Improper Timing of Revenue Recognition

  • SEC v. L3 Technologies, Inc.: The SEC charged L3 for failing to maintain accurate books and records and failing to maintain adequate internal controls when the company improperly recorded $17.9M in revenue from a contract by creating invoices associated with unresolved claims that were not delivered when the revenue was recorded. According to the SEC’s order, employees “immediately reported concerns regarding potential violations of L3’s accounting policies and internal accounting controls to L3’s internal ethics department,” but the subsequent ethics review failed to uncover the misconduct due, in part, to “a failure by ethics investigators to adequately understand the billing process.”

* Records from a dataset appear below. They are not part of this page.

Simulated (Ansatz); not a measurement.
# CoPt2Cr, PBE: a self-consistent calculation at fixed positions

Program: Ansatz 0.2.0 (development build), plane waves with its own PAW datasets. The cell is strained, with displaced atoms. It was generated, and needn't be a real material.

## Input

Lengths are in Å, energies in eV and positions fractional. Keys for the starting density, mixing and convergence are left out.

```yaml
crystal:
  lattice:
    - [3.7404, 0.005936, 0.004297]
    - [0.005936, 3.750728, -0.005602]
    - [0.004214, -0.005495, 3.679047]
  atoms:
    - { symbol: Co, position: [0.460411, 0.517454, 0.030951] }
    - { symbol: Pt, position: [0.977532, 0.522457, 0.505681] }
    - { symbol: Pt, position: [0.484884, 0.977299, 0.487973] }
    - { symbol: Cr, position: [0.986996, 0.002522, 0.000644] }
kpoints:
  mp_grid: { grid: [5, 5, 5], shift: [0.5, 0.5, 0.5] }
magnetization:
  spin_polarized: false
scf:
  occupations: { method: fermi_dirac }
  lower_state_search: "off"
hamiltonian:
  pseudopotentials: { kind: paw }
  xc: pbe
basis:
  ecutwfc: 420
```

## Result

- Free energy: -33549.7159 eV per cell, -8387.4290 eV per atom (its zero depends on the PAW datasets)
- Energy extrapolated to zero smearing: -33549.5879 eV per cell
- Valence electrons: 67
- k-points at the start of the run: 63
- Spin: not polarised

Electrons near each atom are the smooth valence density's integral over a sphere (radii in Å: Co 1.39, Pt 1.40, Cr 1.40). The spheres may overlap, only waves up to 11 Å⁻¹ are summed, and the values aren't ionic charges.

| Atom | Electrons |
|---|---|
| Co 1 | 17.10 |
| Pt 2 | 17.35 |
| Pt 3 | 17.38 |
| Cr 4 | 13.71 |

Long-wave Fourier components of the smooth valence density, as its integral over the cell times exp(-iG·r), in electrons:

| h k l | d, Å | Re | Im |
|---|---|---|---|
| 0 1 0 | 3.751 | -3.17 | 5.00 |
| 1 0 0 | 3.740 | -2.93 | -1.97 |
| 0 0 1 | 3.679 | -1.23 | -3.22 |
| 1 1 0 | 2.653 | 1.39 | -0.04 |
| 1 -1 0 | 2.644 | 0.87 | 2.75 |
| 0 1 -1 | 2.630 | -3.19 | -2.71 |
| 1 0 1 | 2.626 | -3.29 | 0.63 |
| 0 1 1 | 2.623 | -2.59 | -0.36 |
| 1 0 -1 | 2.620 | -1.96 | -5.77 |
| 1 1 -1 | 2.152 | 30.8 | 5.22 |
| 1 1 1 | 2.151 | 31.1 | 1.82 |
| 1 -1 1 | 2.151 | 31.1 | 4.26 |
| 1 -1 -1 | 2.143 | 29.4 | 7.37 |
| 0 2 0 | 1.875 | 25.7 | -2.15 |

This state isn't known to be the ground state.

  • SEC v. Dickson: The SEC charged IGI Inc. with fraudulent accounting practices and reporting, inadequate internal controls, and books-and-records violations for engaging in fraudulent sales-cutoff practices and other improper accounting practices. As a result of the improper sales-cutoff practices, “IGI misstated its assets, revenues, and net income” for several years.

Fictitious Sales

  • SEC v. Putnam: The SEC charged Anicom Inc. and its directors with violating federal securities laws after the company falsely reported millions of dollars of nonexistent sales to inflate net income by more than $20M. According to the SEC’s complaint, Anicom included in its financial statements millions of dollars in sales to a fictitious customer, SCL Integration.